2015 Sundance Film Festival Award-Winning Shorts on Tour from Sundance Shorts on Vimeo.
Films
World of Tomorrow
Short Film Jury Award (Best of Fest)
Written and directed by Don Hertzfeldt. U.S.A., 17 minutes.
A little girl is taken on a mind-bending tour of the distant future.
SMILF
Short Film Jury Prize: US Fiction
Written and directed by Frankie Shaw. USA, 9 minutes.
A young single mother struggles to balance her old life of freedom with her new one as mom. It all comes to a head during one particular nap-time when Bridgette invites an old friend over for a visit.
Oh Lucy!
Short Film Jury Prize: International Fiction
Written and directed by Atsuko Hirayanagi. Japan/Singapore/U.S.A, 22 minutes.
Setsuko, a 55-year-old single so-called office lady in Tokyo, is given a blonde wig and a new identity, Lucy, by her young, unconventional English-language teacher. “Lucy” awakens desires in Setsuko she never knew existed.
The Face of Ukraine: Casting Oksana Baiul
Short Film Jury Prize: Non-Fiction
Written and directed by Kitty Green. Russian and Ukrainian, 7 minutes.
Adorned in pink sequins, little girls from across a divided, war-torn Ukraine audition to play the role of Olympic champion figure skater Oksana Baiul, whose tears of joy once united their troubled country.
Storm hits jacket
Short Film Jury Prize: Animation
Written and directed by Paul Cabon. 2014, France, 13 minutes.
A storm reaches the shores of Brittany. Nature goes crazy, and two young scientists get caught up in the chaos. Espionage, romantic tension, and mysterious events clash with enthusiasm and randomness.
Object
Short Film Special Jury Prize for Poetic Vision
Written and directed by Paulina Skibińska. Poland, 15 minutes.
A creative image of an underwater search in the dimensions of two worlds—ice desert and under water— told from the point of view of the rescue team, of the diver, and of the ordinary people waiting on the shore.
Director Bios
SMILF: SMILF is Frankie Shaw’s first short film, which she wrote, directed and starred in. She is currently developing a TV show from the story. Shaw graduated from Barnard College of Columbia University with a degree in literature, then moved to Los Angeles where she currently lives. Shaw first received recognition acting in the completely improvised Sundance film The Freebie and then as the oddball drunken cheerleader in the sitcom Blue Mountain State.

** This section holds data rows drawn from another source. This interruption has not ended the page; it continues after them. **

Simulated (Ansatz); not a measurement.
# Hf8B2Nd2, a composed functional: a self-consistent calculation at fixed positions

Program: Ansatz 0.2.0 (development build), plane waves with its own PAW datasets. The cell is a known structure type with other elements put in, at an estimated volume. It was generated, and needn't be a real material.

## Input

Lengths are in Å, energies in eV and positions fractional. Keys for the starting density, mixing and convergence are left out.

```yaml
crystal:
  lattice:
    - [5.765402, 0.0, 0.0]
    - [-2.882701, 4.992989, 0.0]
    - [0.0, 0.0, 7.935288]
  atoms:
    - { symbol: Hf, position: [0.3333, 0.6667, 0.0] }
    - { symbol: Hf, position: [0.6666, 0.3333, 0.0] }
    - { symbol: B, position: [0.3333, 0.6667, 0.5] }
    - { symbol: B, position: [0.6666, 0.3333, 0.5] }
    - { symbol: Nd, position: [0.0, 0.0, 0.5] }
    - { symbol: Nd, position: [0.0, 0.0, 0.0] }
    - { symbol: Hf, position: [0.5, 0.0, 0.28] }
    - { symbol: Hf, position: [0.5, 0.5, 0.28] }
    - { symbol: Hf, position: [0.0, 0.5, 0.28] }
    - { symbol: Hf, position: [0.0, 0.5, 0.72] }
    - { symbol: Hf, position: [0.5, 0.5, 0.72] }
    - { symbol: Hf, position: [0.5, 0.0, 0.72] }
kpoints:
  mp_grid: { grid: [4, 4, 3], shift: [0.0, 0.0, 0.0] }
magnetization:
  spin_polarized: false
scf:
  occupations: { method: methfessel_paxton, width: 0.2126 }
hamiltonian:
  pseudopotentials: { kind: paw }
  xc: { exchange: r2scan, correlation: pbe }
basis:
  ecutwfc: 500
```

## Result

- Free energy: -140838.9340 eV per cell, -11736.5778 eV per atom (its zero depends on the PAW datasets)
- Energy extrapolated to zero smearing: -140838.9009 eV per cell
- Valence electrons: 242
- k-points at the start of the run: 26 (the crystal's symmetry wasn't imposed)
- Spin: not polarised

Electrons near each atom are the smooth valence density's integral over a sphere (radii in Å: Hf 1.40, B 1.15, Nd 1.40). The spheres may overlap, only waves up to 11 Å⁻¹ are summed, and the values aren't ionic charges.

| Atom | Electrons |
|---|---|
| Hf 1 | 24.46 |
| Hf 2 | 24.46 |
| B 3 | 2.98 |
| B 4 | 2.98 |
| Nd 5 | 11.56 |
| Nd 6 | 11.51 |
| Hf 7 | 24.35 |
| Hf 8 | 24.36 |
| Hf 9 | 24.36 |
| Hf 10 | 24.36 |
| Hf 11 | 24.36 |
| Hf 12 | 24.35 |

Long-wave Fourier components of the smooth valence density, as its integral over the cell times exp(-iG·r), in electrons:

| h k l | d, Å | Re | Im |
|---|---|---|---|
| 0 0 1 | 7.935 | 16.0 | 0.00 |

OBJECT: Paulina Skibińska, born in 1987 in Kowary, near Jelenia Góra, Poland, graduated from the Post-Secondary Studio of Culture Animation in Wrocław in 2009. She earned her M.A. degree in screenwriting at the Łódź Film School (2014), where she is now pursuing her Ph.D. studies. OBJECT isher first film as director. Being a screenwriter of numerous internationally awarded short fiction and animated films, including http://, The Kiss and 48hTV, Paulina is presently at work on her full-length fiction debut film.
STORM HITS JACKET: Born in Brest in 1985, Paul Cabon is a French director and animator. After a course in applied arts at Estienne (Paris), he attended ESAAT in Roubaix where he graduated in animation. Between 2007 and 2009 he studied at La Poudrière in Valence, where he directed Sauvage, which won the special student film prize in the Annecy festival in 2010. He has worked as an animator, scriptwriter and background artist and character designer for the series Michel at Folimage and as an illustrator in various fanzines.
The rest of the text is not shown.